Auditing Docker Containers in a DevOps Environment

Docker Audit

Boot Up the Behind

Another important component to think carefully about is what happens when the newer init system, systemd, starts up a modern day Linux after a reboot. The command

$ systemd-analyze
Startup finished in 1.026s (kernel) + 5.925s (userspace) = 6.952s

shows you the slowest services to load when you boot up your system, so you can name and shame those services (and then fine tune them afterward). Just under six seconds of userland applications are slowing down the system. The next command shows the top five worst offenders:

$ systemd-analyze blame | head -5
          2.084s fail2ban.service
          1.958s cloud-init.service
          1.851s cloud-init-local.service
          1.597s apache2.service
          1.134s postfix.service

As you can see, during the last reboot, the fail2ban rules took a whopping two seconds. Be aware these values change with each boot depending on a number of events, so don’t focus entirely on these metrics, just the slower packages. Remember that systemd also can load its services using parallelism.

What’s this got to do with auditing, you might ask? Quite a lot, actually.

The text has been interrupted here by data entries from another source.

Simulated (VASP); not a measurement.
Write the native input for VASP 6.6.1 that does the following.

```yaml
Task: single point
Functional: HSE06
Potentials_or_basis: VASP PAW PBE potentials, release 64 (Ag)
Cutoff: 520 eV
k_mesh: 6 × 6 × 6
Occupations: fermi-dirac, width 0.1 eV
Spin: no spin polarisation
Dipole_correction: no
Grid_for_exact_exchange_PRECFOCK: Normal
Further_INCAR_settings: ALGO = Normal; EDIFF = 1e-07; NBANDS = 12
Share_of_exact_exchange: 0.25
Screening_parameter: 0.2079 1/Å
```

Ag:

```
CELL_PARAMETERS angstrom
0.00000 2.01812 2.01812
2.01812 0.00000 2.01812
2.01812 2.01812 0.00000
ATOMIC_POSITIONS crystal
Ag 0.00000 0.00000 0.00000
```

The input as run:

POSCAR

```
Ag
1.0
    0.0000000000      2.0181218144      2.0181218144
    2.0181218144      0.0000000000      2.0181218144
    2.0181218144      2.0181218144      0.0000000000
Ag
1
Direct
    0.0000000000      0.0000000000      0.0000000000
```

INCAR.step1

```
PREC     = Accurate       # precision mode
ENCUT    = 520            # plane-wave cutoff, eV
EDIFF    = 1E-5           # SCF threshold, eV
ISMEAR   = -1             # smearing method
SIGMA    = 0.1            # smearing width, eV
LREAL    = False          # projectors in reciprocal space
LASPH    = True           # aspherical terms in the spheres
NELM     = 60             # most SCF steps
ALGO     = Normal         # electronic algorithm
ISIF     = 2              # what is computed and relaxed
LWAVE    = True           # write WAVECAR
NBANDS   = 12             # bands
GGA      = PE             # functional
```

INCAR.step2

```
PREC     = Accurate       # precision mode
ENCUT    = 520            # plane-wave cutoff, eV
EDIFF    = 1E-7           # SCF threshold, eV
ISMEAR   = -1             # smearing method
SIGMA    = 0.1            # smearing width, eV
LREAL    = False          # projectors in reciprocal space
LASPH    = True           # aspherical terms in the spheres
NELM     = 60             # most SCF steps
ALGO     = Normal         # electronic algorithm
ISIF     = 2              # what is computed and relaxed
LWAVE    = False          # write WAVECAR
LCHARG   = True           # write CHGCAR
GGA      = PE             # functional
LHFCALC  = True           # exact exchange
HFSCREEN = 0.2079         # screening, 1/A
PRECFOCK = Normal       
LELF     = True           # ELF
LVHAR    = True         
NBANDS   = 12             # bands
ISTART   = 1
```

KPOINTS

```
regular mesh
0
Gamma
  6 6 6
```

It’s very important to log services during the boot process with auditd and not just let those services do whatever they like (e.g., think about trojans, keyloggers, and boot-level malware) without generating any logging that can then be referenced later.

Out of the box, auditd needs a little help. I suspect this might not be the default (on Red Hat machines, anyway) because of performance-related concerns. If you have a multitude of badly organized rules, you can incur a slight kernel performance hit as each bit of activity is checked then logged before being executed. You should do more research if you’re using a shipload of rules in a production environment.

Assuming you’re using the GRUB bootloader, you can append a simple audit=1 to the kernel or linux line within your GRUB config, depending on your Linux flavor.

In Debian, I add the line

GRUB_CMDLINE_LINUX="audit=1"

to the /etc/default/grub file, which then is added to /boot/grub/grub.cfg after the update command:

$ grub-update

This is slightly different on Red Hat derivatives (which, strictly speaking, create a new config file; potentially, there might also be an update equivalent that you can use instead).

$ grub2-mkconfig > /boot/grub2/grub.cfg

As you can probably guess, it’s now just a case of rebooting the system and looking at the start of the logfile to see which services are now also to be logged to the auditd logfile /var/log/audit/audit.log , as well.

Talkin’ Loud And Sayin’ Nothing

All this log output isn’t very useful if you’ve no idea what it means. Interpreting the audit.log file is clearly very important, and I won’t claim it’s always easy, but with some exposure you’ll get the hang of it eventually.

Bear in mind that many of the logs are event based and the timestamps, which are written something like

msg=audit(1513507481.075:145)

are how the system clock records each event: a timestamp (the longer number) followed by a colon and then the ID applied to it (the shorter, trailing number). If a number of events happen at once (which you’d expect on modern systems with high-power threaded CPUs), many entries could have the same time and ID. Using this knowledge, you can check when and what happened in what order.

If you’ve used Linux for a while, then fields such as pid (process ID) and ppid (parent process ID) should make some sense. A handy entry to look out for is auid , which is the “actual user ID” of the user that generated this activity (even if they became root as UID 0, the original user is logged).

With time, this becomes easier to fathom, so don’t despair if it initially induces eye strain; just refine searches with queries per event across short time periods.

Immutability

One important thing to note is the “immutability” feature in auditd . As mentioned, auditd makes its configuration and logfiles accessible only to the root user for very good reasons. Imagine if an attacker got into a system and wanted to affect an application (e.g., sshd ) to hide a second SSH port for backdoor logins. If they knew auditd was dutifully logging all their actions, they would clearly want to disable some, if not all, of the SSH ruleset to hide their actions.

Fear not. Simply append this tiny additional config parameter to the very end of your rules.d/audit.rules file:

-e 2

The result of adding this line to your config is that the only way to alter the auditd rules on a running system after it has been booted up with that setting in place is to rewrite the rules in the config file (i.e., edit, then rerun augenrules , and perform another reboot). As a result, of course, you need to pay much more attention to rebooting systems and treat random reboots as suspicious activity, which you should be doing, anyway.

One gotcha is being mindful of the fact that the system is using the immutability flag in its configuration.

You can tell if immutability is enabled by running the --load option with augenrules :

$ augenrules --load
/sbin/augenrules: No change

In this case, the audit system is in immutable mode, so no rule changes are allowed.